Elmhurst College will award its highest honor, the Niebuhr Medal, to the Reverend Walter Brueggemann ’55, widely known as the foremost Christian scholar of the Hebrew Bible.
Rev. Brueggemann will be the first Elmhurst College alumnus ever to receive the Niebuhr Medal, which was established in 1995 to recognize extraordinary service to humanity. The Niebuhr Medal reflects the values of esteemed Elmhurst graduates Reinhold and H. Richard Niebuhr, two of the 20th century’s most influential theologians.

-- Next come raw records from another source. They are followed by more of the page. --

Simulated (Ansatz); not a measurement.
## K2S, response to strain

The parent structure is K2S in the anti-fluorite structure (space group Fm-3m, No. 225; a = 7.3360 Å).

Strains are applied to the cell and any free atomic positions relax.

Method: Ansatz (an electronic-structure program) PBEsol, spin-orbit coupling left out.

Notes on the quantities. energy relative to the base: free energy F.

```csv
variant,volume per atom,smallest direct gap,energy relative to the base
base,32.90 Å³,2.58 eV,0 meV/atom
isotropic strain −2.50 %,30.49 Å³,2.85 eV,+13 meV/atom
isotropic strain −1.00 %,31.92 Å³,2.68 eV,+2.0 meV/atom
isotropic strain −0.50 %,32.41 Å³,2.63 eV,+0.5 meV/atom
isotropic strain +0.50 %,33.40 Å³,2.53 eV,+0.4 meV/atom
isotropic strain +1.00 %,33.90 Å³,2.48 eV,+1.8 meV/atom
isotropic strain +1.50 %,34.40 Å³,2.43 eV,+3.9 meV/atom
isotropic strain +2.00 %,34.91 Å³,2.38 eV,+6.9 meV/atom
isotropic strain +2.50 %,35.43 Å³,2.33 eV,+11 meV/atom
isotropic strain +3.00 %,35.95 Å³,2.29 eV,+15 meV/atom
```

Elmhurst College will host two public events to mark the occasion. On Friday, October 23, he and Elmhurst College Chaplain H. Scott Matheney will discuss the legacy of the Niebuhrs—in particular, their impact on Brueggemann’s life and work, and on the life of the College—during “Reflections with the Chaplain.” The event will begin at 4:00 p.m. in the Prospect Room of the Frick Center. The event is free and open to the public.
On Sunday, October 25, Rev. Brueggemann will preach at both the 9:30 a.m. and 11 a.m. services at Fourth Presbyterian Church (126 E. Chestnut St., Chicago).
Walter Brueggemann is a widely published author—no scripture scholar in America sells more books or informs more sermons than Brueggemann. A United Church of Christ minister, he is professor emeritus of Old Testament at Columbia Theological Seminary in Decatur, Georgia.
After graduating summa cum laude from Elmhurst College, Brueggemann went on to study at Eden Theological Seminary in Missouri and completed his doctoral work at Union Theological Seminary in New York, where Reinhold Niebuhr served on the faculty. Brueggemann taught at Eden for 25 years, then at Columbia, and wrote a substantial library of books.
As both a scholar and a believer, Brueggemann views his task as not only to illuminate the text of the Old Testament, but also to help the text illuminate the way of his fellow believers. “I decided early on who I was going to be writing for,” he has said. “I was going to be a scholar for the church.”
In practice, this means that Brueggemann’s most devoted readers are not his fellow academics but his fellow ministers. His work occupies a place of prominence in the libraries of pastors because it renders the otherwise remote and inaccessible world of the Old Testament timely and pertinent.
The Niebuhr Medal first was awarded on April 2, 1995, to Nobel laureate and political activist Elie Wiesel. The medal also has been given to Joseph Cardinal Bernardin, archbishop of Chicago; Marian Wright Edelman, founder and president of the Children’s Defense Fund; Lech Walesa, the first democratically elected president of Poland; Millard and Linda Fuller, co-founders of Habitat for Humanity International; historian and author Arthur Schlesinger; and Gustavo Gutiérrez, the Peruvian theologian regarded as the father of Liberation Theology.